Way To Improve A Relationship – If someone were to ask you to rate your relationship: How would you rate yours on a scale of between 1-10? So if you were to answer “5” or less, you would probably think that your relationship would need some working on.

Would you describe your life with your significant other as a routine? Nothing is more boring than a stagnant relationship. Here’s ten easy ways to give your relationship a little OOMPH! 

  1. Make time for each other.

Absence so they say will make the heart grow fonder, but that doesn’t mean that your relationship is likely to thrive without any time devoted to it.  Life gets busy, especially if you have kids/school/a job/a second job and God forbid, ALL THESE THINGS; but your relationship is a priority no matter how full your plate may be. Try if you can to set aside 10-minutes a day, almost use it as a mini-date if you like, where you can snuggle up with your partner, take a quick walk or have some ice cream, or whatever you both enjoy, the benefits of this are immense and after doing this for a short while you will start to look forward to this.

  1. Have a date-night.

Dinner-and-a-movie is a staple for a reason (because it’s fun), but it can grow stale without the occasional mix-up. For example: You could grab coffee or a hot chocolate, go to a park on a breezy day and find yourself with a perfect excuse to cuddle.

  1. Take an adventure.

Do something exciting together! You could take a cruise, go on a road-trip, jump out of a plane, visit a rain forest, or climb Mt. Everest (bit extreme I know but you get the idea). But planning it together will give you that commonality and create that connection between you, and could bring you closer together as a result.

  1. Learn something new.

Tackle a hobby of mutual interest with your partner. Whether you want to learn to speak another language, become a contestant on a game show or start a new hobby it is up to you. Challenging yourselves to grow will strengthen your bond and shake-up your ho-hum love life.

  1. Create a Bucket List.

Make a list of all the crazy, ambitious, and wonderful things you want to do with your partner. Be happy you have someone to share your life with. Take small steps to make your Bucket List items happen.
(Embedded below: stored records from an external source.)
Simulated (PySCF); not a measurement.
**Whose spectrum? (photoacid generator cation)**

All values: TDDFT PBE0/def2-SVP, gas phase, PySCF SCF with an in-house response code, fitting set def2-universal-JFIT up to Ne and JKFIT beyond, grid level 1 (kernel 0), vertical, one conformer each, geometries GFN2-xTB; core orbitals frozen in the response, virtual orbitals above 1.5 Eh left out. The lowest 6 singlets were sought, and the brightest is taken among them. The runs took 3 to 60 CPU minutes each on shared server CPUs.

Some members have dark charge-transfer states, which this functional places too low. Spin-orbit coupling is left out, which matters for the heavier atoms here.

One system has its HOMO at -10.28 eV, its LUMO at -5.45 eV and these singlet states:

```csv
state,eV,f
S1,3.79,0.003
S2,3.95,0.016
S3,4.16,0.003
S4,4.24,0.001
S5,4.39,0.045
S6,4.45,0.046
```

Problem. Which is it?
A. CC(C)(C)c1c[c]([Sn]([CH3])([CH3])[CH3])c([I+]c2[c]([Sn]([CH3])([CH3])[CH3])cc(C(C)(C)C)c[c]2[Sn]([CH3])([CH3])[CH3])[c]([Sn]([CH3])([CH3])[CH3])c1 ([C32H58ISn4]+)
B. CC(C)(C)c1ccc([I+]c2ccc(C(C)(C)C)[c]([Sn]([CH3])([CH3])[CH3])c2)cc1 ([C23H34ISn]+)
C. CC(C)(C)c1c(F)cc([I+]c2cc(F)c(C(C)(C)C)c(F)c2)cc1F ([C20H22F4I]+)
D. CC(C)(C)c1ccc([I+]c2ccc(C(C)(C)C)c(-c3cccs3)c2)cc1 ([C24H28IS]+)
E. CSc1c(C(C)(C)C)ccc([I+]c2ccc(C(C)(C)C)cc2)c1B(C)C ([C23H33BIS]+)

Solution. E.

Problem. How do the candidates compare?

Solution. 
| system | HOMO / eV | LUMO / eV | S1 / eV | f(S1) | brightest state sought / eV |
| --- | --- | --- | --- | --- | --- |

  1. Count to 10 when you’re angry.

There is no reason to bottle up our feelings in relationships. I know you might be intimidated by conflict, but there is no hiding from it. Sure, you could just keep saying “nothing is wrong,” but that would only delay the inevitable. Feelings that are held in, internalized have a way of building into something big. So, if something has annoyed you, take a deep breath and let’s deal with it:

If you find words escaping your lips, you know one of those hurtful comments that you’re going to regret saying later, hold it in and count to ten. Breathe in. Breathe out. Still want to say it? Go for it. Not so much? Crisis averted.

  1. See it from the other side.

“It was a great surprise to me when I discovered that most of the ugliness I saw in others was a reflection of my own nature” Gandhi

Before you criticize another person, take a second to look at the scenario from their perspective. Most people act the way they do for a reason. See yourself in their eyes to make sure the problem isn’t your own.

  1. Give and receive.

Did you get a wonderful back rub after a rough day at the office? Return the favour (or surprise your partner with a tasty dessert or coffee at work). A perceived imbalance in who puts the most into your relationship can make a person upset quicker than you would think. Split chores and housework fairly, take turns deciding what to have for dinner, and aim for equality in your relationship.

  1. Express yourself

You can’t expect your partner to know something is wrong if you don’t tell them. Expressing your feelings is so important (especially if you’re being asked “What’s wrong?” repeatedly). Confrontation isn’t fun but it’s also unavoidable sometimes. Dragging out a fight is just going to place unnecessary strain on your relationship, so get it over with and express yourself.

  1. Appreciate each other.

What do you find sexy or handsome about your partner? Do they have any quirks you find wonderful? What is the sweetest thing they ever did for you? Sometimes, we’re so busy focusing on our partner’s negative traits that we forget to appreciate what we have and what made us fall in love with them in the first place.